“If you think Richard Dawkins is too easy on religion, go down to that end of the room,” I said, indicating the steps up to the bookstore. “And if you…”
“Careful…” someone said.
And I was. There were several believers-in-God present – the exact number depending on your definition – and I didn’t want to make a joke that might be taken the wrong way.
“If you’re, uh… very theistic, go down to the other end,” I finished, indicating the fireplace. “And if you’re somewhere in between, go somewhere in between.”
This was part of an icebreaker at the first night of a retreat on “Nontheism among Friends” (Quakers) I co-facilitated last weekend, at the wonderful Powell House conference center in upstate New York. After everyone distributed themselves along the length of the room, we added a second axis: “If you’re totally closeted, move towards that wall, and if everyone knows exactly what you believe, move towards this wall.”
When we finished, we looked around and realized we had become diffused throughout the entire room. There was a special quality to that silent moment, and then someone said something to the effect of (if I recall), This is a good group, I trust you all.

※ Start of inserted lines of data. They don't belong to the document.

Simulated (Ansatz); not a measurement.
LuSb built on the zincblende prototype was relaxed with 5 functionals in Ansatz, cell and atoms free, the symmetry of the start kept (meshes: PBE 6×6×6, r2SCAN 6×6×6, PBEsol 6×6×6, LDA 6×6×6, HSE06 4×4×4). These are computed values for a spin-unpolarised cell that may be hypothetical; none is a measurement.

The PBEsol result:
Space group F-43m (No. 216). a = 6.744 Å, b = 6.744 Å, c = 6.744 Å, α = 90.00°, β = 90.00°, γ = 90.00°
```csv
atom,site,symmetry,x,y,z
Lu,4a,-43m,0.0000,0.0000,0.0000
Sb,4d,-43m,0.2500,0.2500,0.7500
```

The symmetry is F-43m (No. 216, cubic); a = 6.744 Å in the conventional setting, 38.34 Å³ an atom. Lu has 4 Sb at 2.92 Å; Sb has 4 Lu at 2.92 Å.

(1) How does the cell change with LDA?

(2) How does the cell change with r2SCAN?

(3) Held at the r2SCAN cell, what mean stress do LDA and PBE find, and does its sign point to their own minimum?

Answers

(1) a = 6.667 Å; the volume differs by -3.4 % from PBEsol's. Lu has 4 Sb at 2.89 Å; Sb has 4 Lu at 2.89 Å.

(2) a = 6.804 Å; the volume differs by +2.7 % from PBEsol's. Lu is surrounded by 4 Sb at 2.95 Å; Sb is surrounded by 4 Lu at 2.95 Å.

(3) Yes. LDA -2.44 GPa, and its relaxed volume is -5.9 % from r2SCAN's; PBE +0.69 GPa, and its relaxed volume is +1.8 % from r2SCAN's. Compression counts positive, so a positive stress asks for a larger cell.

Just prior to this, my co-facilitator Robin Alpern had led us in a similar exercise, about one’s length and intensity of Quaker involvement, with similarly diffuse results. These were both her idea, as she had used them at a previous version of the same retreat two years ago. I like them because they not only break the social ice (you have to chat with people to decide where to go), but also disrupt the possible assumption that “nontheist Friends,” or “theistic Friends” for that matter, are a monolithic group.
In a similar vein, we spent the first night and morning giving extended introductions, about 10-15 minutes each. The idea was to get to know each other as people, each with our own histories and journeys, before talking about the issues more abstractly.
Which we began to do after lunch on Saturday.
The first afternoon session we planned as a kind of “orientation” to many of the existing concerns and activities of the NTF community – FGC, publishing, minutes of inclusion [Update: see comments], unity with other Friends, and so on. We probably should’ve started with some basic definitions, however, since that’s what many people wanted to talk about. What is “nontheism”? “Atheism”? What, really, does “God” mean? There are no definitive answers to these questions, but going over some common NTF definitions of nontheism would’ve been a good idea.
After a bit, we broke up into interest groups. The one I went to was “nontheism in the broader culture,” where the younger people among us reported that high school-age people, at least in the northeast, seem pretty ferociously (and unreflectively, they thought) anti-religious. One participant talked a bit about Stuart Kauffman‘s book Reinventing the Sacred, and shortly before we had to return to the larger group, I posed the question of how much people sympathized with the motivations of the “neo-atheists,” i.e. alarm at the creationist movement or militant Islam.
(I can’t actually remember what the other two interest groups were! I think they may have been “unity with theistic Friends” and “language.”)
After dinner, we got physically re-energized by a game of Big Wind Blows (of which I am the master, only being in the middle twice), and had a full-group discussion of nontheism and spirituality. One theme we kept coming back to was spirituality as connection – a sense of connection with the people and the environment around us.
Sunday morning we had a traditional meeting for worship, followed by sharing about what Quaker worship meant for us, and what we were “doing” during the hour of silence.
In the final session, we asked people to share what they might to do as a result of this weekend, and several (three I believe) said they now felt clear to join their local meetings. One person cried (and brought some of us to tears), and a number of others seemed moved. Afterward, Rik’s blog post about his positive experience was good to read as well.
I too found the weekend moving – not so much because of the topic, which after all Robin and I were officially the experts on, but because it was the first time I’ve felt connected (that word again) to a close Quaker community in a long time. I haven’t felt very connected to my local meeting, where I’ve been attending for two years, partly because it’s large and hard to get to know people, and partly because I haven’t tried as hard as I could.
I also find myself wondering if Quaker nontheism is becoming mainstream enough that it’s time for me to focus on other concerns, at least after this summer, when Robin and I will be facilitating a workshop at FGC in Blacksburg. Lately I have felt led to focus more on my professional life and less on Quaker activities; even within Quakerism I have other concerns that may deserve more attention – the accessibility of historical and contemporary information, outreach and growth, class and race, gender and sexuality, and how our practices can better foster community and spiritual growth.